He wears a black coat, has a thick crop of dark hair and an eye for observing details in an attempt to solve crimes in London.
You could be forgiven for thinking that you are watching a version of Benedict Cumberbatch’s Sherlock, but what you are actually witnessing is what comedian Alan Davies describes as a “piss take” of the cult TV detective, in the opening episode of the forthcoming new series of his hit comedy drama Jonathan Creek.
The direction mimics Sherlock's flash camera angles and close-up focus on clues as it presents Ridley, a character played by Kieran Hodgson who is studying criminology.
Ridley longs to meet Creek, a detective he admires. But he mistakenly thinks he is capable of using Sherlock’s techniques and at one point deduces that Creek, played by Davies and his wife Polly (Sarah Alexander) have recently travelled north to Iceland, using the fact that his watch is an hour behind as evidence.
“Shall I tell him it needs a new battery,” says Creek...
Davies said that Creek writer David Renwick is a Holmes fan – but mainly of the Sir Arthur Conan Doyle books.
“Sherlock is great – I’m a fan,” said Davies at the launch of the new three-part series today.
“I don’t know what Benedict Cumberbatch would make of it. He is probably far too busy as a Hollywood superstar,” added Davies.
Davies revealed that he hasn’t yet caught up with the latest series of Sherlock.
“I have a two year old and a four year old – I haven’t had a chance to watch them,” he said.
Asked why the show had engaged in the parody, Davies said that writer David Renwick "never panders to what’s in vogue.”
“He will never watch Sherlock and say all the fast cutting... and so on and say we should do that. He will watch that and take the piss out of that.”
Kieran Hodgson (pictured, below), the actor behind the parody, admitted that he studied Cumberbatch for inspiration.
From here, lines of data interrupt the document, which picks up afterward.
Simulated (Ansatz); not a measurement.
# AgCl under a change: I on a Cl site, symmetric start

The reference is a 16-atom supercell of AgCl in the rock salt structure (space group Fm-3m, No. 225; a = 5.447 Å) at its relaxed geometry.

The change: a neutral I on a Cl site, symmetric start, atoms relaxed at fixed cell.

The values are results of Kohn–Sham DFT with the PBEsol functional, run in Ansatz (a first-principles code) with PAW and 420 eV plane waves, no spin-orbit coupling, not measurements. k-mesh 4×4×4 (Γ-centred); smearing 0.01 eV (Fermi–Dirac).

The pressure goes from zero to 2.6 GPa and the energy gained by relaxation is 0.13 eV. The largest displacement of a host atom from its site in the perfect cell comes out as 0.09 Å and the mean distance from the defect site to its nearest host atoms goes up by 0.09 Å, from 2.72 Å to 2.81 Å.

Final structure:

He told RadioTimes.com he watched Cumberbatch’s Sherlock performance in order to get the “patter” and “delivery”, adding: “”Wearing the coat and everything I felt a bit like Sherlock. It’s quite nice flouncing around.
“It was very interesting, trying to be him, it feels quite busy but a lot of the movement comes from the camera."
However he does not believe Cumberbatch will see the tribute.
“I imagine he will be too busy to watch it. I am sure he will like it. It’s not the only pastiche going at the moment and imitation is the sincerest form of flattery.”